Several Issues Fanning the Flames
The meetings of the Turkish Foreign Minister during his visit to the US dealt with many bilateral and regional issues, in addition to discussing the security challenges of US policy in the Middle East, and its effect on Turkish national interests and security. The most prominent of these issues are the following:

1- Ceasefire in the Gaza Strip: Turkish Foreign Minister Hakan Fidan, during the G20 meeting in Brazil and the conclusion of the Antalya Diplomatic Forum, urged the international community to take a more proactive stance towards achieving an immediate ceasefire in Gaza, enhancing assistance to the inhabitants of the region, and resolving the conflict through the implementation of a two-state solution.
Turkey has vehemently condemned the Israeli assaults on Palestinian civilians in Gaza and has advocated for the prosecution of the perpetrators for genocide at the International Court of Justice. Turkey has compiled a comprehensive report detailing Israeli transgressions, which was transmitted to South Africa for presentation to the International Court of Justice, and disseminated to various governments and legislative bodies worldwide.
The Israeli military’s ongoing operations in the Gaza Strip were discussed during a meeting between the Turkish Foreign Minister, the US Secretary of State, and the US National Security Advisor. During the meeting, Fidan emphasized Turkey’s stance on the urgent need for a ceasefire in Gaza and the escalation of humanitarian assistance to the affected population. The joint Turkish-US statement issued at the seventh meeting of the Turkish-American strategic mechanism highlighted the mutual agreement between Turkey and the US regarding the critical nature of resolving the Gaza conflict and promptly addressing the humanitarian emergency. Furthermore, both parties reiterated their dedication to achieving a lasting resolution based on the two-state solution.

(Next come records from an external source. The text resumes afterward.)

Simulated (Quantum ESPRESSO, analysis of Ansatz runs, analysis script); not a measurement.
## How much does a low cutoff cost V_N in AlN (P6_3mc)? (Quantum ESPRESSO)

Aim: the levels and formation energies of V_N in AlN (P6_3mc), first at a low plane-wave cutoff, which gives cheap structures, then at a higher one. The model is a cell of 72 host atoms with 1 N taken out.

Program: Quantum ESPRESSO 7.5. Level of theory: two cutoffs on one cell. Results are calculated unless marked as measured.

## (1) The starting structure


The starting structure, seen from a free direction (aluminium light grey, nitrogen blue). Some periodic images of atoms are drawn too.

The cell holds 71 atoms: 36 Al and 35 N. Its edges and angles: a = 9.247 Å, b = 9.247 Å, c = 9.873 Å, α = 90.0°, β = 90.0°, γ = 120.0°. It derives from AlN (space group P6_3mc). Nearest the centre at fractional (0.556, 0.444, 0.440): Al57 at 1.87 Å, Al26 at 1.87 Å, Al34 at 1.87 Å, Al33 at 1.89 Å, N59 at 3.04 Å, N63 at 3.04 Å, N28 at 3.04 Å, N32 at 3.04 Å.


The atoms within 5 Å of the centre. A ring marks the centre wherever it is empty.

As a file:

2- US support for Kurdish militias: The Turkish Foreign Minister raised concerns regarding US backing for the Kurds in Syria during discussions with American officials. The Syrian Democratic Forces, comprising the Kurdish People’s Protection Units and Arab combatants, have been a significant ally of the US-led coalition in combating ISIS for the past decade. Conversely, Turkey urges the United States to cease its assistance to the Kurdish militia, citing perceived implications on its national security. Ankara views the Kurdish People’s Protection Units as affiliated with the Kurdistan Workers’ Party, designated a terrorist group by Turkey.
Turkey asserts that the US continues to provide military assistance, logistical support, and engage in joint training and maneuvers with the Kurdish People’s Protection Units in northern Syria, despite Turkish objections, viewing this support as a threat to its national security. Consequently, Turkey is intensifying its military campaigns against the concentrations of Kurdish units and affirms its commitment to establishing a security buffer zone up to 40 kilometers deep inside Syrian territory along its southern borders. The Turkish Foreign Minister highlighted extensive discussions on US backing for the Kurdish People’s Protection Units with his US counterpart, the National Security Advisor, and congressional members during the Strategic Mechanism meetings for Turkish-American Relations in the US.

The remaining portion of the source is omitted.